We are afraid that shared code snippet prints zero for the value of stopwatch.ElapsedMilliseconds on console, while working with the PDF document shared by you in very first post of this topic. Therefore, we have requested for a narrowed down sample application along with respective PDF document so that we may proceed further to assist you.

Moreover, you may try to iterate through each page and perform the operation and then share your kind feedback with us.
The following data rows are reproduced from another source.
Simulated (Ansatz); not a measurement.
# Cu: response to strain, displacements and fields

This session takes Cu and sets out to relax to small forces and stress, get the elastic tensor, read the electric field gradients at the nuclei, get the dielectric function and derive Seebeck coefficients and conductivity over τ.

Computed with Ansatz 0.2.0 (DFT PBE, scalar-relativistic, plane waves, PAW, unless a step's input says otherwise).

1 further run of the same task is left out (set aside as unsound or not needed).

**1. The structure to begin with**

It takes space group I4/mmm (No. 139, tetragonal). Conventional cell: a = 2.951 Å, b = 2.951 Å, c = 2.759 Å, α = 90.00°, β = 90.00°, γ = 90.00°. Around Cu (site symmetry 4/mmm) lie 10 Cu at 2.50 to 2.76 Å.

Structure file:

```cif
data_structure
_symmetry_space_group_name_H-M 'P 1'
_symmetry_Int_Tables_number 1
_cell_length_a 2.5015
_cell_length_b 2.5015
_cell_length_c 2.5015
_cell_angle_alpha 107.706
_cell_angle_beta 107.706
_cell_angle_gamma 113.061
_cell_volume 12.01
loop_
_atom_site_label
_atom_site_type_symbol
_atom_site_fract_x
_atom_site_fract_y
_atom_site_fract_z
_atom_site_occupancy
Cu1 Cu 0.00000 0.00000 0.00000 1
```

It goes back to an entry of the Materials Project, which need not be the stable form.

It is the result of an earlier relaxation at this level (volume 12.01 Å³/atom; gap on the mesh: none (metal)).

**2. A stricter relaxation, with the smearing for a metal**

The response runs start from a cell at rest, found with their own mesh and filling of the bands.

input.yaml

foreach (Page page in pdf.Pages)
{
    page.Accept(textFragmentAbsorber);
    //get the extracted text fragments
    var textFragmentCollection = textFragmentAbsorber.TextFragments;
    var stopwatch = new Stopwatch();
    stopwatch.Start();
    foreach (TextFragment textFragment in textFragmentCollection)
    {
        textFragment.Text = "".PadLeft(textFragment.Text.Length);
    }
    stopwatch.Stop();
    Console.WriteLine("Time Consumed: " + stopwatch.ElapsedMilliseconds);
}

Simon_Karpen · February 21, 2019, 8:55am

Weird… Please, find archived solution along with the document. NOTE: license file is not included.
I tried the Pages approach but it is slower than original one.
Also I found a way to make the solution 2 times faster with this code:

foreach (TextFragment textFragment in textFragmentCollection)
        {
            foreach (TextSegment segment in textFragment.Segments)
            {
                segment.Text = "";
            }
        }

The code runs 30 sec instead on 64 and seems to do what I need. Still looking for improvements.
By the way, is Aspose still not multi thread-friendly?

Farhan.Raza · February 21, 2019, 6:59pm

@Simon_Karpen

Thank you for sharing requested data.

We have been able to notice slow performance while working with shared solution and have also verified improved performance with TextSegment approach. We have logged a ticket with ID PDFNET-46046 in our issue management system for further investigations. We will let you know as soon as some significant update will be available in this regard.

Moreover, Aspose.PDF for .NET is multi-thread safe API as long as only one thread works on one document at a time. So different threads can safely work on different documents at the same time.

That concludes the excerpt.